Why am I mentioning this? Well, to my surprise the h-index is being taken very seriously by many people. A Google search shows the h-index is spreading and becoming very influential, very quickly. Standard citation services like the Web of Science now let you compute h-indices automatically. Promotion and grant evaluation committees are making use of them. And, of course, the h-index has been extensively discussed in the blogosphere (e.g., here, here, here, here, here, here, and here).

Hirsch focuses his discussion on physicists, and I’ll limit myself to that group, too; I expect the main conclusions to hold for other groups, with some minor changes in the constants. For the great majority of physicists (I’ll get to the exceptions), the h-index can be computed to a good approximation from the total number of citations they have received, as follows. Suppose T is the total number of citations. For most physicists, the following relationship holds to a very good approximation:

(*) h ~ sqrt(T)/2.

Thus, if someone has 400 citations, then their h-index is likely to be about half the square root of 400, which is 10. If someone has 2500 citations, then their h-index is likely to be about half the square root of 2500, which is 25.
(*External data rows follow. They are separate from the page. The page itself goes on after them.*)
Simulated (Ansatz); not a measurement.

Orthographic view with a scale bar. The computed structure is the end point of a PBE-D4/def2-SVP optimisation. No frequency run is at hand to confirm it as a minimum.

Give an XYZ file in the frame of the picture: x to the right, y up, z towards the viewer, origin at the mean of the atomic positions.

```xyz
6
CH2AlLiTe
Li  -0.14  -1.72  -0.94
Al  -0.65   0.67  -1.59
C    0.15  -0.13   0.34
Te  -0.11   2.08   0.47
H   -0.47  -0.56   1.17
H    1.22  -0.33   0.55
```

The relationship (*) actually follows from the data Hirsch analysed. He notes in passing that he found empirically that T = a h^2, where a is between between 3 and 5. Inverting the relationship, we find that (*) holds to within an accuracy of about plus or minus 15%. That’s accurate enough – nobody cares whether your h-index is 20 or 23, particularly since citation statistics are already quite noisy. Provided a is in this range, h contains little additional information beyond T, which is already a commonly used citation statistic.

What about the exceptions to this rule? I believe there are two main sources of exception.

The first class of exception is people with very few papers. Someone with 1-4 papers can easily evade the rule, simply because their distribution of citations across papers may be very unusual. In practice, though, this doesn’t much matter, since in such cases it’s possible to look at a person’s entire record, and measures of aggregate performance are not used so much in these cases, anyway.

The second class of exceptions is people who have one work which is vastly more cited than any other work. In that case the formula (*) tends to overstate the h-index. The effect is much smaller than you might think, though, since it seems to be that for the great majority of physicists their top-cited publication has many more citations than their next-most cited publication.

In any case, I hypothesize that this effect is mostly corrected by using the formula:

(**) h approx b sqrt(T’)

where T’ is a the total number of citations, less the most cited publication, and b is a constant which needs to be empirically determined. At a guess I’d believe that omitting the top two cited publications would work even better, but after that we’d hit the point of diminishing returns.

Returning to the main point, my counter-claim to Hirsch is that the h-index contains very little additional information beyond the total number of citations. It’s not that the h-index is irrelevant, it’s just that in the great majority of cases the h-index is not very useful, given that the total number of citations is likely to already be known.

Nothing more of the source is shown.